The recent discourse surrounding inclusivity in pedagogy has reached a tipping point where teachers in tertiary environments are altering their practice to implement broader visibility of diversity (Florian 2013). While the key focus of the majority of writing sits within secondary education models or traditional areas of STEM, music and creative practice remains underrepresented in conversations around inclusive pedagogy (Montemayor et al 2018). In gender, Butler argues: Subversiveness is not something that can be gauged or calculated. I do think that for a copy to be subversive of heterosexual hegemony it has to both mime and displace its conventions (in Kotz in Artforum).
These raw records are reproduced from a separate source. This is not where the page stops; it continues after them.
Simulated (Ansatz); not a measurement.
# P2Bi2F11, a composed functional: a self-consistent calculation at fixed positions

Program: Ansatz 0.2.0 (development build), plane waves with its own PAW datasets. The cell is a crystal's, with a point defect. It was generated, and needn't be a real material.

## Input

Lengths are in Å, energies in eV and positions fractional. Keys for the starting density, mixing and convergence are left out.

In this major-label international release, three different attempts in displacing gender stereotypes were experimented with in the creative output of this research: the degendered implementation a vocal production interacts heavily with the gender-ambiguous range (Dacakis 2000) to create a physical melodic displacement of gendered vocals in a sound recording; Lyrically, the work employs a lost-love story framed in a first person conversational narrative with no pronominal gender identifiers, thus degendering pronoun use; the visual work is a collaboration with non-binary film-makers and a cast of 40 diverse and deliberately gender ambiguous people using a layering technique that never allows the face of any one gender to be viewed at any one time. Let Me Down subverts by way of mimicry and displacement (Butler), responding to how creative work can increase visibility of LGBTIQ+ allyship in music pedagogy.
Let Me Down has been released internationally by Sony Music Australia with over one-million streams over various platforms since it’s 2017 release. The work was also presented in the conference proceedings at the International Association for the Study of Popular Music’s ANZ conference in 2018.